The Circuit Rider

In her colorful history written in 1914, Mary Salome Eaton (1826-1917) wife of Rev Matthias Myers Eaton (1816-1878) painted a view of daily life in Georgetown in 1861.[1]   Rev Eaton was a Circuit Rider, as intinerant Methodist Episcopal preachers were known in those days.  A circuit was portrayed by the amount of time it took to cover one round and by the number of miles on horseback.  For example, Rev Eaton served the “Harrisonville Circuit” in 1848.  It was a circuit covering six weeks while riding 500 hard miles to minister to the far flung faithful.  He would preach every day save Wednesday and three times on Sunday.[2]

 

Georgetown Circuit Contribution Card 1865 (Anna L and John F Nash Collection)

Georgetown Circuit Contribution Card 1865 (Anna L and John F Nash Collection)

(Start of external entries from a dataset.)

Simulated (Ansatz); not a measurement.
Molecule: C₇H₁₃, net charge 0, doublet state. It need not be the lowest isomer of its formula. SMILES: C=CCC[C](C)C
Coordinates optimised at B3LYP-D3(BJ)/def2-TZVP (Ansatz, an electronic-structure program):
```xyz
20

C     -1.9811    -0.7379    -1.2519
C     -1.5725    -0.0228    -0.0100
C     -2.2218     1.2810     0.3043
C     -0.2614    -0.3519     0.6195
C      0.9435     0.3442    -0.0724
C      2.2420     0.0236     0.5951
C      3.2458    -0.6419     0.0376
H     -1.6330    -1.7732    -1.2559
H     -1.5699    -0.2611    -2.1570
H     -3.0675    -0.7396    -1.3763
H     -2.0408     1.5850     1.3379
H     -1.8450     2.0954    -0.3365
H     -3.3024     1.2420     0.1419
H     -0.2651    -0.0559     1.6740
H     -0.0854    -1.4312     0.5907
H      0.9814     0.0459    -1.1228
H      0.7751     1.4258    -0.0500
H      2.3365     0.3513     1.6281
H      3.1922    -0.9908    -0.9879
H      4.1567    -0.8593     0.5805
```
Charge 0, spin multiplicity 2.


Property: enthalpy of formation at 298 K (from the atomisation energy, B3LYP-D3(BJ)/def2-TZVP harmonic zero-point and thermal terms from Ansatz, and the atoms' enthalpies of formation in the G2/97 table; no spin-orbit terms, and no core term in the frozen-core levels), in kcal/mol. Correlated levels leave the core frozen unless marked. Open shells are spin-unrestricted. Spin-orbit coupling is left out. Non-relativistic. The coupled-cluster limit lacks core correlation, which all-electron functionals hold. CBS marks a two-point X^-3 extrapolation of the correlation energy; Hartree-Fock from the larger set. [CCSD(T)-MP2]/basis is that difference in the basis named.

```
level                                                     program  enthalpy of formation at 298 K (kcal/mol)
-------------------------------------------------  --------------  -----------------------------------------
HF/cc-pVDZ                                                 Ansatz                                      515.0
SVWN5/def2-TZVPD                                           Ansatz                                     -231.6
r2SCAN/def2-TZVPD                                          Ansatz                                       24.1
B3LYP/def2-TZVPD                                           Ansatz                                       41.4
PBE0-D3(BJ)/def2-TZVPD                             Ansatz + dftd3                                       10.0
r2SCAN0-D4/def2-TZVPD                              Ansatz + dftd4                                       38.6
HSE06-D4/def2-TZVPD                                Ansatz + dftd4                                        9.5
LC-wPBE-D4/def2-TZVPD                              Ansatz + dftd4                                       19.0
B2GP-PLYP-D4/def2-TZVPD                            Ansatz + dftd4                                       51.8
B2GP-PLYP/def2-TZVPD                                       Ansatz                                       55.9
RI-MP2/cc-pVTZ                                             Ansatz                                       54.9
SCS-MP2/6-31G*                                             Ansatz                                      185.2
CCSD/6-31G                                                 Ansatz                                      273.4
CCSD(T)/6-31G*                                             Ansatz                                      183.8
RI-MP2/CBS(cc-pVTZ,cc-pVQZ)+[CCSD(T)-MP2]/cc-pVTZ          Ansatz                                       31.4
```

In 1861, Rev Eaton was assigned to the Georgetown Circuit.  His previous charge had been West Elizabeth, a boat building town along the Monongahela River.   Fittingly, the Eatons moved their household from West Elizabeth to Georgetown  by steamboat.  They spent their first night in Georgetown as guests of “Brother Calhoon and his daughter”. [3]   According to the US Census of 1860, Charles Calhoun, one of the merchants in Georgetown, had one daughter named Amanda and no wife which satisfied the reference.   Charles Calhoun was not related to the steamboating Calhoons of Georgetown until his daughter, Harriet Amanda, married Capt Thomas S Calhoon in 1867.

 

The description of Georgetown in the Eaton journal was not all positive.  It was a “pretty little town” populated largely by steamboat captains and pilots who were often away from home.  They had “plenty of money and fine furnished homes”.  However, the church was “not up to the times nor equal to the wealth of the people”.  Pigs, cows, horses, and dogs “roamed at will”.[4]

 

Their rented home in Georgetown was described as generally satisfactory.  The Eatons were “pleasantly situated” and shared a garden with “Old Lady Poe”.  Her garden was “an old fashioned garden”.[5]  I wonder what a modern garden would have been in 1861.  The garden had a fine bed of asparagus and contained all types of herbs such as tansy, rue, sage, thyme, wormwood, etc.  The flower gardens, bordered with chives, contained names of plants I do not recognize.  Old Lady Poe was Elizabeth Hephner Poe, wife of Thomas Poe Sr and mother of Nancy Ann (Poe) Ebert.  Although Mary S Eaton claimed the owner of the property was a son of Old Lady Poe, I assume Capt George W Ebert and his wife were the landlords.  From the property deed,  George W Ebert bought the property from Jacob Poe in 1845.   That property is now owned by Judy, my sister,  and Nick Maravich.  Some years ago, a large asparagus bed existed on the property which supports the argument that the small house next to the Ebert home was the property rented by Rev Eaton.  A second supporting argument is that Elizabeth Hephner Poe was credited with starting the Methodist community in Georgetown in 1834 so she would have been interested in supporting the new minister.  Lastly, Elizabeth Hephner would have been age 75 in 1861 and living with her daughter’s family.  As the oldest Poe in town, she earned the title – Old Lady Poe.

 

When the Eatons arrived in Georgetown, it was the first year of the Civil War.  Mary S Eaton wrote in her journal “It was a pretty site to see the fleet go down the river.”  The decks were crowded with soldiers.  The banks of the Ohio were lined with men, women, and children cheering.  Several Georgetown boys went to war, among them “two sons of the widow Mahaffy”.[6]   Most if not all the men from Georgetown, enlisted or drafted, served in the Eastern Theater of the Civil War.   Most of the other men worked on steamboats which served as civilian transports for Union troops and supplies on the inland rivers in the Western Theater.  The captains and pilots were in their late forties when the war started.  They were not young and their work was dangerous.

 

The next year,1862, a diphtheria outbreak raged in Jul and Aug.  Although there were many deaths according to the journal, I did not recognize the names of the victims.  Maybe Georgetown was not affected.  Other places on the Georgetown Circuit included Hookstown, Jones, New Cumberland, and Green Valley.  One of those places may have suffered the diphtheria epidemic.   At that time doctors were powerless to save victims of diphtheria.  And to compound that helplessness, there was no undertaker in Georgetown so funeral arrangements were made by family and friends.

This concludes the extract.